Against Politics should probably be read before Justice and Its Surroundings, but since both books are collections of articles, the reader can, as it were, choose his level of difficulty within each. And his seminal book The State probably remains the best entrance door to his thought; moreover, it is available online at the Online Library of Liberty.
To go back to my latest Regulation review (available online in both html and pdf versions—scroll to p. 55 in the latter case) of Justice and Its Surroundings, here are a few excerpts:
Property can be considered as the infrastructure of society and it is, with its consequence of commerce, “prior to political authority, to the state.” All-voluntary private relations and the all-coercive state are at the two extremes of a spectrum. …
De Jasay argues that a cooperative game is played in society, not a prisoner-dilemma game, and that subjection to a central enforcer is not necessarily required. …
In an original typology, de Jasay considers a right as created by a voluntary exchange with a matching obligation. I lend you $100 for one year, and you agree to assume the obligation of reimbursing me $104 next year; thus, I have a right to $104 at that time. A liberty is something physically feasible that I may do if it is not a tort and does not violate an obligation I assumed. …
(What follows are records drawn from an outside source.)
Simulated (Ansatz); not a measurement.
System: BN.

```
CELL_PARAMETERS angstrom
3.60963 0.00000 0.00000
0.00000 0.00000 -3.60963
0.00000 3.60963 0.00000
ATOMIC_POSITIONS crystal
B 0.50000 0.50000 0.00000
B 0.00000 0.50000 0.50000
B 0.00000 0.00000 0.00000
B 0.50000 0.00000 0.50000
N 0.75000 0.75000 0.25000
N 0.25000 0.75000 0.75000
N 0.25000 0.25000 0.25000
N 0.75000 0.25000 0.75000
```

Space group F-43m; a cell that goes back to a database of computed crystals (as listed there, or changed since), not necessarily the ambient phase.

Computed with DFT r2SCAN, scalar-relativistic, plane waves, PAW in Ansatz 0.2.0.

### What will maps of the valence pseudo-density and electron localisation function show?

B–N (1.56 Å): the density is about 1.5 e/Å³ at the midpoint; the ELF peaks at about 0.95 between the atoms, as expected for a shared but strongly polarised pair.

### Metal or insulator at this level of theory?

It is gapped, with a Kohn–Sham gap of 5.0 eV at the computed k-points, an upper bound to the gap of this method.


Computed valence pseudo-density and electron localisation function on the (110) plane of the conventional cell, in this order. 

We can encapsulate de Jasay’s complex theory of justice in a combination of a strong presumption of liberty (or, in fact, liberties), spontaneous conventions as the foundation of law, and a strong respect for private property. …
De Jasay does not believe in a general and formal equality before the law as the liberal state is called to provide. This is because there is no state in his theory. He might say that equality before conventions exists as a matter of fact. Many will find this to be a weakness of his theory, at least in a standard classical liberal perspective.
Other interesting aspects of Justice and Its Surroundings include its attack on egalitarianism and socialism, including market socialism. De Jasay also criticizes Buchanan’s social contractarianism although he shows much respect for him—as Buchanan expressed much respect for de Jasay’s work. My review covers more and provides more detail.
READER COMMENTS
Mactoul
Mar 24 2025 at 12:28am
The world of Jasay is apparently without crime and criminals indeed. Hobbes is not even mentioned let alone refuted.
Is he saying that medieval Venice State etc did not concern itself with commercial law? Even granted that, the medieval states were hardly anarchies. The merchant and his property were protected by the might of the state. More in particular , I would have thought, for the Italian city-states were quite commercial in orientation.This any proto statal authority is particularly strong and odd. One naturally thinks that medieval people were quite strong on authority .
When you start with natural prohibition you end in natural law. What Jasay wants to call immemorial and near-universal cross-cultural conventions –is precisely what others call natural law. A mere convention, if words have any meaning, necessarily lacks the universality. But for some odd reasons, the term natural law is to be deprecated and the term convention misapplied.
Pierre Lemieux
Mar 24 2025 at 11:25am
Mactoul: Some of your points are valid, but most are not and indeed have been refuted by de Jasay. Just in Justice and Its Surroundings, for example, “Hobbes” is mentioned 18 times. Chapter 3, “Prisoners’ Dilemma and the Theory of the State” (a reproduction of his Palgrave entry on the same topic), reviews the failings of Hobbes’s theory, which conceived the whole social game as a prisoners’ dilemma. (See also Chapter 1.) His book Social Contract, Free Ride can be seen as a more technical refutation of Hobbes’ prisoner-dilemma approach.
Mactoul
Mar 25 2025 at 1:01am
I meant Hobbes was not mentioned in your review. From the emphasis on various topics given in he review, it seems that the classical liberals/libertarians are carrying on an interminable and one-sided conversation with progressives/socialists —one-sided because the socialists don’t exist any more and the progressives have moved on to social topics (where the libertarians generally agree with them).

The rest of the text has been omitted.